Hey folks, Dashing user here. Something concerning happened a few weeks ago that is continuing to have ripple effects in our work. That “something concerning” is this:
I’ve read through the issue addressed by that PR and I have no argument with any of it. What I want to discuss is this: why was this introduced in a stable release? An LTS, no less? These marker files didn’t need to be specifically installed, and now all of a sudden they do. Our CI broke without us changing anything, which turned into a flag day trying to find what broke and fix it, holding up releases and development. Several other ROS 2 packages broke, which sadly burned another team member’s time tracking down the same issue.
This is continuing to effect us, weeks later. My understanding is that we have a policy of breaking changes being okay between releases (e.g. this would have been fine landing into Eloquent), but can someone please explain how this made it back to Dashing?
I’m not trying to justify it, but from a technical perspective, colcon is not part of the release. It is released for each operating system. So we cannot change this particular item in just Eloquent and not Dashing.
This level of regression was certainly unforeseen and unfortunate.
In general the pure Python packages (like catkin_pkg) are not ROS distro specific. On non-Debian platforms they are installed via pip and on Debian-based platforms there are python(3)-<name> packages available across all targeted Ubuntu/Debian distros. As such an update can’t be made available for only ROS Eloquent but not for ROS Dashing (since both target the very same Ubuntu distro).
If the level of issues would have been foreseen I would guess the change wouldn’t have been merged as is. What made this hard to find was that if you had an existing workspace these marker files already existed so just testing the patch didn’t show any problems. Also on CI for running the tests this wasn’t a problem (and where it was it got resolved by PRs).
Adding a warning (as now proposed in https://github.com/colcon/colcon-ros/pull/79) before removing the automagic creation of the marker files would have certainly been the better approach.
While the warning is appreciated, it only would have helped track down the issue once everything broke, not prevented the breakage in the first place.
Thank you for the explanation. While there is certainly a technical difference, utilities used within stable releases tend to be lumped into “the stable release” by us users, especially ones so pivotal as the build system. Breaking those tools feels the same as breaking the release. This seems like an unfortunate design decision, but it’s one we need to own, not hide behind. I’m assuming we can’t/don’t want to change it, but it backs us into a bit of a corner. As far as I can see, there are two possible paths afforded by such a decision:
Developing colcon is hard because you can essentially never break it as all stable releases are using the same version.
Using colcon is hard because all stable releases are using the same version which means non-backward-compatible changes hit all users, even those of stable releases.
To be completely frank, in my opinion (1) would be the responsible ownership of this design. That does not seem to be the path we’re on. If you insist on (2), can we at least come up with a strict scheduled deprecate-then-remove policy?
That is the very same for each and every Python package we ship. And yes, while it is making things difficult we have managed pretty ok for the past ten+ years with that approach.

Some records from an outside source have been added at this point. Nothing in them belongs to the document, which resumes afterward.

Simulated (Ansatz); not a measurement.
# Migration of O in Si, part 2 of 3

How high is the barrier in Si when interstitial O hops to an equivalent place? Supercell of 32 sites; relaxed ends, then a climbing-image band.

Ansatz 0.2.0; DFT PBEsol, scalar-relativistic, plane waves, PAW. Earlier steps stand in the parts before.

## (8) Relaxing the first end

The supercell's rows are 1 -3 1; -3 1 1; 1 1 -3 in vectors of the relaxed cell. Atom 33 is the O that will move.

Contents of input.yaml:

Also I don’t think the alternative (releasing different version into each ROS distro) would make things easier. E.g. you wouldn’t be able to call any command until you have sourced a distro (chick-egg-problem) which isn’t really feasible for a build tool which you need to bootstrap your very first build.
The main issue here is awareness. When we do know changes are breaking stuff we are very carefully considering how to roll them out and/or modify the change to be compatible (e.g. REPs for evolving the rosdistro database).
If preferred by the community I am absolutely fine with reverting the change for now and only go with the proposed warning. I think though there needs to be a possible transition to move forward at some point (after giving users a transition period and then breaking them if they haven’t acted on it in a visible way). Otherwise we look us into the current state with no possibility to evolve in favor of stability.
I’m a bit stunned by this response. I tried to create this thread to talk about exactly this. Are you implying that you see nothing wrong with what happened? There are no improvements to be had?
To be clear, I’m not suggesting that colcon be shipped in the underlay, it could just be a namespaced binary package frozen on a major colcon version (I’ll ignore the fact that this change was introduced in the same major version ), ros-dashing-colcon or some such thing. The challenge there is having the ability to have both D’s colcon and E’s colcon co-installable.
I do indeed think it should be reverted, but of course I’m only part of “the community.”
I agree, but progress should never come at the expense of your users. I guess we’ll agree to disagree on that point. If you must continue with the current design and if you cannot maintain backwards compatibility for utilities used within stable releases, then can we please establish a deprecate-then-remove policy with a clear schedule?
Your suggestion seems to be very Debian-centric. How should that be done for other platforms (e.g. macOS and Windows) where users install the Python packages from PyPI? I doubt there is any precedence in the Python community for doing N parallel releases of the same package based on the major version.
Anyway the infrastructure we use to release Python packages doesn’t support such a workflow. If you would like to see a drastic change like this that would probably require a thorough design ticket / REP to motivate the change, describe how each and every piece in the pipeline should change as well as coming up with patches to realize that proposal.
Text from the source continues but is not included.